Field Tests Show Strong Agreement Between EXO and 6-Series Time-Series Data in South Carolina Estuary

Continuous water quality monitoring platform in estuary

Continuous water quality monitoring platform in estuary

In March 2012, YSI (a Xylem brand) released its next-generation water quality sonde, the EXO2, which represents a number of advances in sensor and anti-fouling technology. To ensure that a transition to the EXO2 would not introduce discontinuities into long-term data sets established with existing YSI 6-Series sondes, a field comparison of the two sonde platforms was established at a system-wide monitoring program (SWMP) station within the North Inlet–Winyah Bay NERR.

Beginning in July 2012, an EXO2 sonde was deployed in a stand-pipe immediately adjacent to the stand-pipe housing the NI-WB NERR’s YSI 6600V2 sonde. The EXO2 was deployed for intervals of one month. Data from these deployments were compared to the 6600V2, deployed at a two-week interval, as well as a second 6600V2 maintained at one-month deployment intervals. Sonde performance, post-deployment QA/QC and biofouling were quantified for each sonde deployment.

The comparisons revealed a strong agreement between EXO2 and 6600V2 time-series data and suggest longer deployment intervals are possible with the EXO2, relative to the 6600V2.

In addition, the new FDOM sensor available on the EXO2 shows great promise for time-series monitoring of dissolved organic carbon dynamics in estuarine environments.

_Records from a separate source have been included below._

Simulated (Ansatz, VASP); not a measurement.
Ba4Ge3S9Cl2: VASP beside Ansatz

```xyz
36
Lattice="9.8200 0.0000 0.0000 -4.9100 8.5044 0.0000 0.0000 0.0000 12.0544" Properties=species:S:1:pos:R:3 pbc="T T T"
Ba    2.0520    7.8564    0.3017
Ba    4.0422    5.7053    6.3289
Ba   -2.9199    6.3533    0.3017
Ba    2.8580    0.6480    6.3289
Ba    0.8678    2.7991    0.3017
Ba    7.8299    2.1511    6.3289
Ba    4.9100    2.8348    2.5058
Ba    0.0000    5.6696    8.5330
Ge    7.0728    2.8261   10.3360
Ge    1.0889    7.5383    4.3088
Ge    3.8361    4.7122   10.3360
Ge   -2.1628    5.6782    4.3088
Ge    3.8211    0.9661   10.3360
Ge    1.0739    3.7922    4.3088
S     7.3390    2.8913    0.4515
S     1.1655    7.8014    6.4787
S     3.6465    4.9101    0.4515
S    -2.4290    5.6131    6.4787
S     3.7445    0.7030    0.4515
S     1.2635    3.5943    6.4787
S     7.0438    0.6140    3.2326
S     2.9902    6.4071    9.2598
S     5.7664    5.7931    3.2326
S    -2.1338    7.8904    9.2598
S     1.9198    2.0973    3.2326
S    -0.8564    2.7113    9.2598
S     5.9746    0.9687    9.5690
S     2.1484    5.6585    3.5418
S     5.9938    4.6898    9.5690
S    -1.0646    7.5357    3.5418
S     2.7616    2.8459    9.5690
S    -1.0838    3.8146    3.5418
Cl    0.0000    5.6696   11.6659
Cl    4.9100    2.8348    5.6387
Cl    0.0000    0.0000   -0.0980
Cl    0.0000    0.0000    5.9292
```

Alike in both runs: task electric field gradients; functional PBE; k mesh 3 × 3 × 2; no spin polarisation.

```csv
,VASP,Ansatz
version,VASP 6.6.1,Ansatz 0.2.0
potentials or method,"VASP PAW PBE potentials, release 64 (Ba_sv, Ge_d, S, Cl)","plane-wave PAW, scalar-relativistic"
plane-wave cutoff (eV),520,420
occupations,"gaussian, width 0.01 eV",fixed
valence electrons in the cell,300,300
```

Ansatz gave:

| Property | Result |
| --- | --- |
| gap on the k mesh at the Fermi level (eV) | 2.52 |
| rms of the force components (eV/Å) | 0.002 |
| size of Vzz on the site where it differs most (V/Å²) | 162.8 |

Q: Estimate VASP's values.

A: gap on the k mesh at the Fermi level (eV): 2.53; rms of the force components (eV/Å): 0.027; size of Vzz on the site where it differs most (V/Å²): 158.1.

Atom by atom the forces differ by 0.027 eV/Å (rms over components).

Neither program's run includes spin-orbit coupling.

Side-by-side comparison of YSI water quality sondes in estuary

Side-by-side comparison of YSI water quality sondes in estuary

Since DOC is often the largest pool of fixed organic carbon in aquatic ecosystems, time-series measurements of FDOM allow the dynamic nature of this pool to be quantified at time-scales not previously possible with conventional grab-sampling techniques. This dynamic is illustrated in time-series data that spans a dry period of no rainfall followed by three successive rain events (as evidenced in the salinity data). During dry periods, the magnitude and variability in FDOM was driven by salt marsh export and its dilution with coastal waters, but during wet periods significant discharge from adjacent upland wetlands contributed substantially to FDOM concentrations and variability. In contrast, this wet-dry cycle had little effect on particulate matter dynamics (as evidenced by the turbidity data) or on chlorophyll concentrations (which decreased during wet periods as a result of enhanced flushing and reduced growth due to substantial light attenuation produced by high FDOM concentrations).